The British designer on his Aspinal of London collection, his love for couture and designing Pippa Middleton's wedding dress
Designer Giles Deacon on the intimacy of couture
“I don’t really design for wallflowers,” Giles Deacon explains at the unveiling of his new collaboration with Aspinal of London. And the Aspinal women dotted all over this new capsule collection of bags, scarves and purses are anything but. “I drew these characters that exemplify the Giles x Aspinal world: global, cosmopolitan, inclusive ladies,” he says.
“I decided to do Aspinal through my eyes. I didn’t want to make a load of new bag shapes because they have fabulous shapes already. To amplify that meeting of a quintessentially British viewpoint and the couture world, and see how they creatively collide – that was what I was hoping to get,” Deacon explains.

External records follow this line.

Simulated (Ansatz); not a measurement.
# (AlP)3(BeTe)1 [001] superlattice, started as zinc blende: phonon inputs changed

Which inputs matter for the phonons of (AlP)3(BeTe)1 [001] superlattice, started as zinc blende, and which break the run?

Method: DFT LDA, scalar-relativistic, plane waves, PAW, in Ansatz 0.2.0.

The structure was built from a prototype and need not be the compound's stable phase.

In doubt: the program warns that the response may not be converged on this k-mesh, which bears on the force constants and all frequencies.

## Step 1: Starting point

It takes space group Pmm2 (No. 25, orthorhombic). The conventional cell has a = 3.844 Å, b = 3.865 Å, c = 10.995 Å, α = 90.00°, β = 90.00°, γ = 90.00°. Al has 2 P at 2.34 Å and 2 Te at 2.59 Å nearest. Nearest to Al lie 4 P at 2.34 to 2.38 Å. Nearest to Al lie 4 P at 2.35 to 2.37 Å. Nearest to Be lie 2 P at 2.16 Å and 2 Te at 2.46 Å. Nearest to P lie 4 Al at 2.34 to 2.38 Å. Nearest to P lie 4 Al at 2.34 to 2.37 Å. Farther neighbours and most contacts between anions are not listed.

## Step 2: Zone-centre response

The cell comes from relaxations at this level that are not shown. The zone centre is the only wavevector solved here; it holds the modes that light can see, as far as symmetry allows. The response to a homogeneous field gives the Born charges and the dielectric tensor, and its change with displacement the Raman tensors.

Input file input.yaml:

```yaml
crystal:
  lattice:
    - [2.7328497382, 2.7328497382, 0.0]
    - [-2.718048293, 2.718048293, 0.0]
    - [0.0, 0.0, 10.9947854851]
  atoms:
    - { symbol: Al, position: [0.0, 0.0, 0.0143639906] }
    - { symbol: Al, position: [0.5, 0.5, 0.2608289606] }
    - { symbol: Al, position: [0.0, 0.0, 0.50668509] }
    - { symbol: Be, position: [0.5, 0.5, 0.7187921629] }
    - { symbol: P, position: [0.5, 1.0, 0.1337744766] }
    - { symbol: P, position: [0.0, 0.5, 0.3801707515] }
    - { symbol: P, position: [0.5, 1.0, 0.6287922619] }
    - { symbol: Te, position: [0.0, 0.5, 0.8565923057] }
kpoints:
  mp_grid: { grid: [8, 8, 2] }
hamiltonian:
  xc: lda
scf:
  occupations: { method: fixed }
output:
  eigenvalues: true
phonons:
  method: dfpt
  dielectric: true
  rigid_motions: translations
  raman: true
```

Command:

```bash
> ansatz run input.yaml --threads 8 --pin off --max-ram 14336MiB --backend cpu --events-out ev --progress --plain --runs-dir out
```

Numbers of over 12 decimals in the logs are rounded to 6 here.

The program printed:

The result sees Deacon’s illustrations embossed on to Aspinal’s classic clutches and trunk bags, giving them a fresh lease of life. “I just wanted them to be gorgeous, ephemeral objects — desirable things that you want to keep. And timeless as well. In 15 years’ time, they will be as relevant as they are now.”
He officially launched the collection in the UAE last week, alongside Aspinal's creative director Mariya Dykalo, at the British accessories brand's flagship store at The Dubai Mall. The UAE launch follows the collection’s release in the UK and the US - marking the first time Aspinal of London has been available stateside.
It was during a couture fitting with Mariya, who also happens to be married to Aspinal owner Iain Burton, that the collaboration was dreamt up. “She has been a client for a couple of years and she is always arriving at my studio with these fantastic bags, boxes and vanity cases - beautiful things," Giles says. “About a year ago, she suggested that we get together and do a capsule holiday collection of bags and I said: ‘That sounds like a wonderful thing to do.'”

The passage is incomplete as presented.